Created on 2007-12-14 09:20 by therve, last changed 2012-02-05 12:30 by python-dev. This issue is now closed.
The BZ2File class only supports one stream per file. It possible to have multiple streams concatenated in one file, it the resulting data should be the concatenation of all the streams. It's what the bunzip2 program produces, for example. It's also supported by the gzip module. Once this done, this would add the ability to open a file for appending, by adding another stream to the file. I'll probably try to do this, but the fact it's done in C (unlike gzip) makes it harder, so if someone beats me to it, etc.
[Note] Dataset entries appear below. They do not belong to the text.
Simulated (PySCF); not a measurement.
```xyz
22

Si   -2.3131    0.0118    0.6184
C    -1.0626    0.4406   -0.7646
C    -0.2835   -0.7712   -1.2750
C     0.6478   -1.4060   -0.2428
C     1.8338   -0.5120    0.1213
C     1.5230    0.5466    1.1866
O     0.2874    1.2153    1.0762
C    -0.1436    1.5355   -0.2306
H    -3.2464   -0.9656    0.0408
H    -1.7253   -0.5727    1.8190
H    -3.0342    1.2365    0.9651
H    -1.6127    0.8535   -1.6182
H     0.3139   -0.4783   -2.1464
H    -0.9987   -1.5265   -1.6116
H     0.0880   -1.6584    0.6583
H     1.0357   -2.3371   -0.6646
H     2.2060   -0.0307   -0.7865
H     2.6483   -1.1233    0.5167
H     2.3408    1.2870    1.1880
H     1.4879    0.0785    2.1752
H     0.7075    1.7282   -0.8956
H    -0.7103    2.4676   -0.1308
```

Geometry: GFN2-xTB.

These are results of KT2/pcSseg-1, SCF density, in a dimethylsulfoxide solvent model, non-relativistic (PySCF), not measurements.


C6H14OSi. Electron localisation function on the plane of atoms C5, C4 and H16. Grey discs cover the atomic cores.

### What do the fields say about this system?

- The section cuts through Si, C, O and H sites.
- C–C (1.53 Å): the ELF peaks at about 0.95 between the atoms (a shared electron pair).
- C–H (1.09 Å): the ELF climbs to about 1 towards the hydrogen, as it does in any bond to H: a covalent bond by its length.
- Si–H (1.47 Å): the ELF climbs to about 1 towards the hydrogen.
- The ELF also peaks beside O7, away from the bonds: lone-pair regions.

If you're referring to an 'append' mode for bz2file objects, it may be a limitation of the underlying library: my version of bzlib.h only provides BZ2_bzWriteOpen and BZ2_bzReadOpen - it's not immediately clear how you would open a BZ2File in append mode looking at this API. It may be possible to implement r/w/a using the lower-level bzCompress/bzDecompress functions, but I doubt that's going to happen unless somebody (such as yourself? :)) cares deeply about this.
Like gzip, you can concatenate two bzip2 files: bzip2 -c /etc/passwd >/tmp/pass.bz2 bzip2 -c /etc/passwd >>/tmp/pass.bz2 bunzip2 will output both parts, generating two copies of the file. So nothing needs to be done on compression, but uncompression needs to look for another chunk of compressed data after finishing one chunk.
The gzip module supports reopening an existing file to add another stream. I think the bz2 module should not the same.
I've got a patch that fixes this. It allows BZ2File to read multi-stream files as generated by pbzip2, allows BZ2File to open files in append mode, and also updates bz2.decompress to allow it to handle multi-stream chunks of data. We originally wrote it against 2.5, but I've updated the patch to py3k trunk, and attached it here. If there's interest in a patch against 2.7 trunk, please let me know.
sorry, the previous patch was from an old version. attaching the correct version now. apologies for the noise.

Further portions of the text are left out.